The state government fulfilled its election commitment this week, making the religious holiday and AFL grand final day public holidays.

Shamrock Hotel owner Jim Hogan said the government was placing increasing pressure on traders.

“The Australian Hotels Association is against the decision. On a normal Sunday anyway, staff are paid 175 per cent of their normal salary. If you make it a public holiday, it is now 250 per cent of your salary for full-time or part-time staff member or 275 per cent for a casual,” he said.

“If you work a normal Sunday, you should be compensated anyway. In my hotels, if people have religious observances they can have the day off.

“In this day and age where there is employment flexibility, businesses are open seven days a week. People aren’t forced to work weekends or public holidays. The current penalty rates regime is really archaic.”

Mr Hogan said the he wanted to see the state government’s policy for small businesses because “very little had been done in 20 years” to help them.

“This hits at the core especially for tourist centres like Bendigo,” he said.

“There will be tourists wanting to spend money in Bendigo but most traders will be closed. It is not helping the employees, business owners or the city.

“I’m sure traders will do their sums and if it is not economical to open they will have the day off. It’s not good for the city.”

Small Business Minister Adem Somyurek said a Regulatory Impact Statement for the holidays would be completed before the grand final holiday this year.

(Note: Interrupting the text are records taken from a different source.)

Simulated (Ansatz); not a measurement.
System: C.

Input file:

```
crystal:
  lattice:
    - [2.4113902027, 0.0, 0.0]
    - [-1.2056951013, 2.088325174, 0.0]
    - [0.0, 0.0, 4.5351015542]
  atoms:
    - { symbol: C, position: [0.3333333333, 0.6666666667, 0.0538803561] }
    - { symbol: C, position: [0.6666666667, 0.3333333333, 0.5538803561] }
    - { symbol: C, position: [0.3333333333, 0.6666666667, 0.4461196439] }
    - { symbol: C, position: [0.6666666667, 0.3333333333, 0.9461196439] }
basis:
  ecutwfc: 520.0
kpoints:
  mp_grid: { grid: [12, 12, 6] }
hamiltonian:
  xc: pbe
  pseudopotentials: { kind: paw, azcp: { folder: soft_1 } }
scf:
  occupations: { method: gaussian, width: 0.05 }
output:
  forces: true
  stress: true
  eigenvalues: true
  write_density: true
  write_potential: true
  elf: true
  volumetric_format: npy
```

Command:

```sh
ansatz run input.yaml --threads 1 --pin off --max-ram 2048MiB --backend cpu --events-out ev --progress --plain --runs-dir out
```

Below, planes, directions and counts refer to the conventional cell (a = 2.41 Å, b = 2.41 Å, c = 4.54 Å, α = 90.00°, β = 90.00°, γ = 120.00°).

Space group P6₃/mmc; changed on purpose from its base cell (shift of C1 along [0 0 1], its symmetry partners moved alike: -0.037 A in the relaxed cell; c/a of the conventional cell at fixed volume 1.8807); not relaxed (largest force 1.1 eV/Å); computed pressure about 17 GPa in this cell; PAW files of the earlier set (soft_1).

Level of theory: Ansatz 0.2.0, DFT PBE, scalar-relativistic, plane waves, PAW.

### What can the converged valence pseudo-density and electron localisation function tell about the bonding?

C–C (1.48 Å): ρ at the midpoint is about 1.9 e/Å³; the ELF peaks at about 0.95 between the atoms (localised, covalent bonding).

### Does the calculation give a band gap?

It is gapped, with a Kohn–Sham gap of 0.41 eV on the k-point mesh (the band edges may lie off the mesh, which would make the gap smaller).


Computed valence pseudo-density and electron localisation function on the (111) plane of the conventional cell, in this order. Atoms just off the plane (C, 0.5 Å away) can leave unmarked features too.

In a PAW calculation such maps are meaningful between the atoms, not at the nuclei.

“Easter Sunday is no ordinary day. For some bizarre reason Easter Sunday was not a public holiday, the former government decided to make it an ordinary day rather than a public holiday. We are fixing what we should have been a public holiday from the start.

“We think it is fair for anyone who is asked to work on a Sunday to be appropriately compensated.

“If you have a look at our nurses and emergency services workers, while we are enjoying Easter Sunday they are out at the coal face keeping our community safe. It needs to be fair to them.”

The former government removed Easter Sunday trading restrictions in 2011 but did no make it a public holiday.

But VECCI chief executive Mark Stone said thousands of small businesses would “foot the bill” for the two new public holidays.

“The new holidays will result in both lost productivity and higher wage costs for small business at a time when many are facing difficult trading conditions,” he said.

The Bendigo Traders Association was contacted for comment but did not respond before print.